Leader: Our educational system is failing working class boys

What the Sutton Trust calls “Missing Talent” is especially prevalent among the white working class, whose educational performance is worse than any other demographic group’s.

By New Statesman

The educational underachievement of the most disadvantaged children in England is a disgrace. A new report from the Sutton Trust, published on 3 June, makes clear the scale of the problem: children who grow up in poor homes have less than half as much chance of getting top GCSE grades as those from other families. Boys from disadvantaged backgrounds perform especially poorly, including many of those who thrive at primary school but later flounder. Indeed, over a third of boys on free school meals who are in the top 10 per cent of performers at the age of 11 have, by the age of 16, fallen outside the top 25 per cent. Something is going very wrong – and needs urgently to be addressed.

What the Sutton Trust calls “Missing Talent” is especially prevalent among the white working class, whose educational performance is worse than any other demographic group’s. While just 28.3 per cent of white boys eligible for free school meals earn five good GCSEs, at least 39 per cent of mixed-race, Asian and black boys do so. This is an indictment of the support that struggling white, working-class pupils receive. The situation is particularly bad in the north and the Midlands, where eight out of the ten worst-performing local authorities identified by the Sutton Trust are located.

Meanwhile, state education in London provides an astounding contrast. It is easily forgotten just how poor many of the capital’s schools were when Labour came to power in 1997. But today state schools in London comfortably outperform those in the rest of England. The growing economic power of the capital has helped, of course. So, too, has immigration, which not only brings children from highly motivated families into the system but also helps to create a culture of hard work and ambition: white British children in London state schools are outperforming those in the rest of England.

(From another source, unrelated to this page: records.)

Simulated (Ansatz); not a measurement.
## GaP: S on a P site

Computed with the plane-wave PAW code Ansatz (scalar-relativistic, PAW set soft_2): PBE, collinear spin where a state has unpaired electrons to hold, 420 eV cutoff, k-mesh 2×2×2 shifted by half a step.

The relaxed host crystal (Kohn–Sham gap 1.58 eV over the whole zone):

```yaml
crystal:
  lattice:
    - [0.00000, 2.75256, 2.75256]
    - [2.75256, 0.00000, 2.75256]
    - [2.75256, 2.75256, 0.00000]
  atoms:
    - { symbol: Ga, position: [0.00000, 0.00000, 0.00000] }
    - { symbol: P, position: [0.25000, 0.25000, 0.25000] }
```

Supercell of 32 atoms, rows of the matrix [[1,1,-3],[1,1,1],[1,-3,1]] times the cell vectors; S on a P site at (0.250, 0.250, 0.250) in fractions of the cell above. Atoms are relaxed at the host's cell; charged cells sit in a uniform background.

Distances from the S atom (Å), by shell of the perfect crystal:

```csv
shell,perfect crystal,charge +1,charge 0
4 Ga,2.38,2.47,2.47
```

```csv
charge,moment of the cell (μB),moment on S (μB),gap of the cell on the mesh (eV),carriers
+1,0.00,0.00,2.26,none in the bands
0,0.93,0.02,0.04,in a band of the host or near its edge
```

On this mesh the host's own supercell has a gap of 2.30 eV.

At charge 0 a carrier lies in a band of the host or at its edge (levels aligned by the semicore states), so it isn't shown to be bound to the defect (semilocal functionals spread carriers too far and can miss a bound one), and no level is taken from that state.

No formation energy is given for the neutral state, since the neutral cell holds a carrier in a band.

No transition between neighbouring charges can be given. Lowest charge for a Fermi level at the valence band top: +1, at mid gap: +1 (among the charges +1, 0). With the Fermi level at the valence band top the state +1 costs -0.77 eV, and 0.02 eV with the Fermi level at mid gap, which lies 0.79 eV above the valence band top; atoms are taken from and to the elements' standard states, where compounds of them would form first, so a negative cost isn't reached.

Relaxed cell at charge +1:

London benefited from politicians’ recognition of how bad its schools had become. Nearly every initiative designed to enhance state education since 1997 – including the introduction of the academies programme; Teach First, which fast-tracks talented graduates into difficult or failing schools; and the London Challenge, which concentrated on raising the quality of leadership – has given the capital top priority at the expense of the rest of the country. Lamentably, it is only this September that Teach First will expand into some rural and coastal areas such as Great Yarmouth. Small wonder that Michael Wilshaw, the Chief Inspector of Schools for England and head of Oftsed, warned in 2013 that underperforming pupils in many market and seaside towns were “invisible”.

Perhaps the most important lesson of the success of London’s schools is to put ideology and dogma aside: what matters is what works. However, even more vital than pragmatism is to enhance the prestige of teachers, so that the profession can attract the most capable graduates. In Finland, which records the best school results of any country in Europe, teacher training colleges admit only those whose exam results are in the top third. As things stand and as the Sutton Trust reminds us, the correlation between poverty, geography and educational underachievement diminishes us all.